Dear Mexican: Why is it that ever since the U.S./California let you people immigrate, tunnel, weasel or whatever into this country that nothing good has happened and/or come from it? California’s welfare program is burdened with low-life Hispanics. The prison system is 70 percent Hispanic, 45 percent gang-based. Real estate values have dropped sharply, violence due to gangs is rampant, and to top it off, all you motherfuckers are somehow related. What—do you have Hispanic incest festivals? I mean, Jesus Christ, I’d like to go to one restaurant in Southern California and not see a shitload of beaners. Why the fuck can’t you stay in that shit box of a country and leave the U.S. alone? —Fountain Valley Fucktard
Dear Gabacho: Because it’s a shit box, silly! Many wonderful things have happened in California and the United States since the Reconquista officially began in 1965, when the Immigration and Nationality Act made it easier for non-Europeans to invade our shores. The filling of lower-rung jobs by Mexican immigrants forced American citizens to find better jobs, spurring the digital revolution. Revenues have exploded across the United States in those 45 years—how do you think those welfare-taking Mexicans get their government queso? Spare me your causality arguments and get your stats correcto: Latinos make up 38 percent of California’s prison population, and 40 percent of the federal level. Finally, want to visit restaurants with no Mexicans? Try Arby’s.

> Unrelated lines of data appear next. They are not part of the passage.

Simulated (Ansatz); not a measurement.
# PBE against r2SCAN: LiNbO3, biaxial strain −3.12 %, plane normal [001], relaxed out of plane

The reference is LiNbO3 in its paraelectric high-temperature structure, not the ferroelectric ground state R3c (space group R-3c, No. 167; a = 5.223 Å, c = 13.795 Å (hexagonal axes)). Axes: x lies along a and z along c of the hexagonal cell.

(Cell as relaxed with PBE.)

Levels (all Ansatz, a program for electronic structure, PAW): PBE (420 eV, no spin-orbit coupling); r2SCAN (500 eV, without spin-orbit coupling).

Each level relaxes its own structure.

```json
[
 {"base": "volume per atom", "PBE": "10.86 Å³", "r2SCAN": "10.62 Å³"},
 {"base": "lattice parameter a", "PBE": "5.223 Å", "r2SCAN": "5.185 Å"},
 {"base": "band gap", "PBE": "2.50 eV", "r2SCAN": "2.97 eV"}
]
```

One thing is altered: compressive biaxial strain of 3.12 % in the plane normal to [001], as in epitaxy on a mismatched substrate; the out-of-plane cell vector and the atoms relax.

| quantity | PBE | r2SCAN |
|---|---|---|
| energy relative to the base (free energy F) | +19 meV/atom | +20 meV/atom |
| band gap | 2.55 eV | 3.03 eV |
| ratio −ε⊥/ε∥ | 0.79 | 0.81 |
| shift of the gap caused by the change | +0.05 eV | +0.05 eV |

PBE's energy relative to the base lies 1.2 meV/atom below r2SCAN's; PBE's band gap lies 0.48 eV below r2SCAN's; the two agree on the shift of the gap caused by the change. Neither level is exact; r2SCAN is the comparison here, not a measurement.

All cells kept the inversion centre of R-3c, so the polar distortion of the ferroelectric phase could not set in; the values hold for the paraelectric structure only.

Why do Mexicans make up stupid names? I’m not talking about indigenous names that sound different, but when you say them, they have a standard pronunciation. I’m concerned about names that are entirely made up, like with extra syllables that aren’t linguistically logical. I’m also concerned about parents who name their children foreign names that they don’t know how to spell. I’ve met tons of little Mexican boys named Giovanni, but their moms or dads spell it Giobani, Geovany, Jobany. These spellings aren’t even phonetic in any particular language. Also, I am sick of all the variations of Jazmin—Jasmin pronounced Yasmin, Yazmine, Yasmina, etc. Most of the time the J is pronounced like a Y when, in reality, the flower name Jazmin pronounced with the J from jalapeño is really beautiful. I’m also sick of all the Mexican kids named “Bray-yan” because Brian is a stupid name, even in English. What happened to naming kids after saints? —Linguistically Loco
Dear Wab: People bastardizing names is a hallmark of the human experience: the Hebrew Yochanan is the root for John, Jean, Juan, Joao, Ivan, Johan, Jan, Evan, Giovanni, Hans, Sean, and many, many other variants. And Mexicans stateside don’t use saints’ names in Spanish because—as I repeat in this column ad nauseum—they assimilate. As the Mexican’s old UCLA professor Edward Telles and his Department of Sociology colleague Vilma Ortiz showed in their 2008 book, Generations of Exclusion: Mexican Americans Assimilation and Race, the longer Mexicans live in this country, the more likely they’ll bestow non-Spanish names on their children. No joke from me on this point—just basking at the satisfaction of stats proving the Know Nothing nation wrong again. Give up, already, pendejos!